US Assesses Strategic Post-Crisis Alliances
WASHINGTON — THE United States is floating ideas with its Arab allies on the future of Middle East security that would significantly strengthen Washington's strategic position in the region. Arab and European diplomats point out, however, that the durability of any new Arab-US security arrangements depends largely on three factors: a US commitment to regional economic development; a regional agreement to remove weapons of mass destruction from Israel and Iraq; and above all, a solution to the Israeli-Palestinian problem, an issue brought to the fore by the shooting deaths last week of 21 Palestinians in Jerusalem.
Diplomatic sources say that Washington's ideas include a promise to come to the aid of Arab allies under attack. According to one Western European diplomat, the US would sell arms to its Arab allies and would preposition military equipment in Saudi Arabia and Egypt. Also, the Egyptians would station troops in Persian Gulf countries that feel threatened.
State Department officials so far have declined to elaborate on the issue of Middle East security arrangements. But one administration official conceded that Secretary of State James Baker III has ``been getting commitments from [Arab] governments that we ought to look at the future'' of such arrangements.
Iraq's invasion of Kuwait last August and the subsequent response of Arab nations have galvanized changes taking place in Arab societies. Countries are switching alliances. Regional pressure points are changing. Regimes face domestic challenges.

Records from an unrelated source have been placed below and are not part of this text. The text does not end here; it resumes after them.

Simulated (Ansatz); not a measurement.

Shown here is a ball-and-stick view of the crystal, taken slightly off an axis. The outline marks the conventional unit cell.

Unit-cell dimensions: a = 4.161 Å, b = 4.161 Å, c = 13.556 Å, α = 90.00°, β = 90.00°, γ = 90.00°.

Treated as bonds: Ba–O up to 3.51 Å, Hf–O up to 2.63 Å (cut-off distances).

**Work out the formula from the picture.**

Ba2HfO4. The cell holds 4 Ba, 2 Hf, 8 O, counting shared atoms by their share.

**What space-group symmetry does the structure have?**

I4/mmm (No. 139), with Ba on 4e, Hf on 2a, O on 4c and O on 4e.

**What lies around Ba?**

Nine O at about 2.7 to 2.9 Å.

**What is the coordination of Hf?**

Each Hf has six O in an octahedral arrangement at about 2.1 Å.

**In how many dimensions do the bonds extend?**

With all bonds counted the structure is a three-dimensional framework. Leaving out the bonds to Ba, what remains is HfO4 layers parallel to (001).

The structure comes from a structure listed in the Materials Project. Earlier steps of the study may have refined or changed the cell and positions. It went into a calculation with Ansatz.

Already, the changes have been remarkable. Syria, once considered by the West to be hard-line, is now viewed as moderate and has allied itself with former rival Egypt. Jordan, once close to Egypt and Saudi Arabia, has moved toward Iraq and relations with Riyadh are close to the breaking point.
Even if Iraq withdraws from Kuwait, says a senior US official, ``you could still have Saddam sitting'' in Baghdad.
``There will be informal, bilateral arrangements,'' says the western European diplomat. ``It boils down to American weapons and Egyptian manpower. The Egyptians will be the police in the Gulf monarchies.''
The emerging US ideas appear to reflect a retreat from Secretary Baker's statements before a congressional committee in early September. Baker said then that the US was aiming for a Middle East version of NATO for the post-crisis period. Officials familiar with the region say this would be unworkable given enduring Arab suspicions of the West.
One country crucial to the US is Jordan. The West perceives King Hussein as tilting toward Iraq - the result of pro-Saddam sentiment in the country's mostly Palestinian population. But King Hussein could have had another reason for failing to align with Saudi Arabia and the West: The King is said to believe that Saudi Arabia incited Bedouin tribes in southern Jordan during the 1989 riots against price hikes, experts say.
Rashid Khalidi, associate director of the Center for Middle East Studies at the University of Chicago, says the rivalry between the Hashemites, now ruling Jordan, and the Wahabis, the ancestors of the Saudi ruling family, goes back to the 18th century when the Wahabis overran Mecca, the holiest of Islamic sites.
In recent times, Saudi and Jordanian rulers had found a common interest in countering the threat from Iran.
Now, say Western diplomats, Syria, Egypt, and Saudi Arabia will twist King Hussein's arm to make sure the Hashemite Kingdom rejoins the moderate, pro-Western camp.
And Israel, alarmed by the pro-Iraq sentiment among Jordanians, will abandon any notion that Jordan is Palestine.
``As long as Saddam is in power in Iraq,'' says an Arab diplomat, ``Israel will want Jordan as a buffer state. [Ariel] Sharon's idea of Jordan as the Palestinian state is dead.''
But the major change will surely be a grouping of Arab states allied with the US. Until now, only Bahrain and Israel have welcomed a significant US military presence. Washington stresses the importance of military pre-positioning in the region in order to avoid costly and time-consuming large-scale mobilization.
Pre-positioning in Saudi Arabia would constitute a major breakthrough for the US on the Arabian peninsula.